The producers of Life, Galapagos and Yellowstone bring us The Great Rift. Visible from space, Africa’s Great Rift Valley runs four thousand miles from the Red Sea to the mouth of the Zambezi – a diverse landscape of erupting volcanoes, forest-clad mountains, spectacular valleys, rich grasslands, vast lakes and mighty rivers. Home to the greatest concentration of animals on earth – lions, crocodiles, elephants, hippos and flocks of flamingos – and pastoralists such as the Maasi – this is a land of constant geographical turmoil. It will take you to another world – a world of exotic extremes, where the forces of nature have shaped the landscape and so created a hotbed of evolution. It is the very cradle of mankind.


Spectacular landscape and wildlife photography, including glimpses of previously unknown species, enliven this BBC documentary series about the Great Rift Valley, a massive and unique ecological zone that stretches across Eastern Africa. Hugh Quarshie narrates this three-part examination that focuses on game herds of the savannah, the wildlife of Tanzania’s highlands, and the plant and animal life of the region’s volcanic mountains.

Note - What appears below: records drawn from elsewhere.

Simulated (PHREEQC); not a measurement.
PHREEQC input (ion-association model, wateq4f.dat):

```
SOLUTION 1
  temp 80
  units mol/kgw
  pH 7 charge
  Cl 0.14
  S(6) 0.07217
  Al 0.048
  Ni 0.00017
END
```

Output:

The three episodes are themed and titled as such: “Fire,” “Water,” and “Grass.” Each of them at least go over briefly about what the Great Rift is and how it was formed: by a plume of lava that pushed up on the middle of Africa and essentially formed cracks at the edges of the plume which eventually created great big volcanoes and valleys and all sorts of geographical wonders. Really though, it’s just a big valley with some zoological favorites inhabiting it. The filmmakers introduce us to some of these creatures and teach us how they interact with each of their unique habitats.

The Blu-Ray comes with a making-of featurette at the end of each section. But, it’s only ten minutes long and covers the basics. When it’s all said and done, it’s a rather basic TV on Blu-Ray presentation for a nature documentary mini-series. The A/V Quality is impressive with a flawless 1080p transfer matched by HD-lossless audio. I couldn’t quite peg it as TrueHD audio, as the receiver kept saying it was a master audio mix. In the end, I’d recommend a cautious purchase.